Putin to freeze Nato arms treaty

The Russian president has said he was suspending Moscow's obligations under the Conventional Forces in Europe Treaty.

Putin to freeze Nato arms treaty
The Russian president has said he was suspending Moscow's obligations under the Conventional Forces in Europe Treaty.

Vladimir Putin, in an annual speech to the Russian parliament, said the Nato signatories to the 1990 treaty were not respecting it, and the US plan to put missile systems in Poland and the Czech Republic made matters worse.

He said Russia would look at withdrawing from the treaty altogether if negotiations he proposed with Nato countries failed to resolve Russia's grievances.

Russia says the missile shield plan, which Washington says is intended to protect it from attacks by so-called "rogue states", is a threat to its national security.

In what was effectively his last state of the nation speech, Putin said foreign money was being used to meddle in Russia's internal affairs and called for tougher laws to fight "extremism".

"There are those who, skilfully using pseudo-democratic rhetoric, would like to return to the recent past - some to loot the country's national riches, to rob the people and the state; others to strip us of economic and political independence."

Putin did not cite specific countries as sources of foreign funding, but the comments echoed recent Russian official complaints against US funding of democracy-promoting organisations in Russia.

Officials have repeatedly alleged that such funding aims to provoke mass opposition protests such as those that helped propel pro-Western leaders into power in neighbouring Georgia and Ukraine in recent years.

Police cracked down on a series of opposition protest marches this year, beating some demonstrators and detaining hundreds.

Opposition forces say Putin is strangling democracy through an array of measures to centralise power and increase the influence of large political parties such as his allied United Russia party, which dominates the Russian parliament.

But Putin, in his speech, said it was part of "a revolutionary step modernising the elections system ... [it will] help the opposition widen its representation".

Housing offensive

Putin also promised the "second, large-scale electrification of the country". The first was launched by Vladimir Lenin in 1920.

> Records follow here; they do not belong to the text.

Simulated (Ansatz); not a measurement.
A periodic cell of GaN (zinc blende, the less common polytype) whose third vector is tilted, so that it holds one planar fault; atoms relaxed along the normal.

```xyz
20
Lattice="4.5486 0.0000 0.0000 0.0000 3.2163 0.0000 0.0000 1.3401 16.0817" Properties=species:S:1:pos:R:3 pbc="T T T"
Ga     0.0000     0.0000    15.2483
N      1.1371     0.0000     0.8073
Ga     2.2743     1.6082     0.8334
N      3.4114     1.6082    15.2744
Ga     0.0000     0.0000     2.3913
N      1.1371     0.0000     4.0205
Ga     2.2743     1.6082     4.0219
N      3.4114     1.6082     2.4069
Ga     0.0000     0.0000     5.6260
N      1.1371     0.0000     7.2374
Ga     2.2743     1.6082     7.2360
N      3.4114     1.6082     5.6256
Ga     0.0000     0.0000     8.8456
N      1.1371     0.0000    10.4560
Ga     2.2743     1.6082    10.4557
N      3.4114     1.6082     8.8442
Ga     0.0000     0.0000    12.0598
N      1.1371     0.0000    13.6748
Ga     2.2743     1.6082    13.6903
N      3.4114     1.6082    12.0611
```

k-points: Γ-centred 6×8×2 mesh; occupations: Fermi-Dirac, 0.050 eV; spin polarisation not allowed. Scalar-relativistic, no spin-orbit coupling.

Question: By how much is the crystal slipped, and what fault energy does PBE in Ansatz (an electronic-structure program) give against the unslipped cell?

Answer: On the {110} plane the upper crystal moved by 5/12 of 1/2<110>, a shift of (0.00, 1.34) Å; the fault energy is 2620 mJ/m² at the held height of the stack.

"By 2020 we must boost power-generation in Russia by two-thirds.

"To achieve that the state and private-sector firms will invest 12 trillion roubles ($467bn)."

Russia will build 26 nuclear power plants over the next 12 years. Hydro-power, roads, rail, ports and airports will all get money, as will a new system of canals to link the Volga and Don rivers, thus facilitating exports from Caspian Sea states.

Canal building was a particular obsession of Josef Stalin and claimed the lives of thousands of forced labourers, but this time around Putin said he wanted business to do the work, with state cash serving as a "catalyst".

And, in a nod to Nikita Khrushchev's 1950s drive to build the apartment blocks that still dot Russian cities, Putin vowed to speed housing construction to 100-130 million square metres per year from the 80 million now planned.

Putin said: "It would be great to build no less than one square metre of housing for each citizen of Russia." The population of Russia, the world's largest country by area, is 142 million.

Tim Ash, emerging markets economist at Bear Stearns, said: "A lot of emphasis was placed on progress in rebuilding Russia as a great power."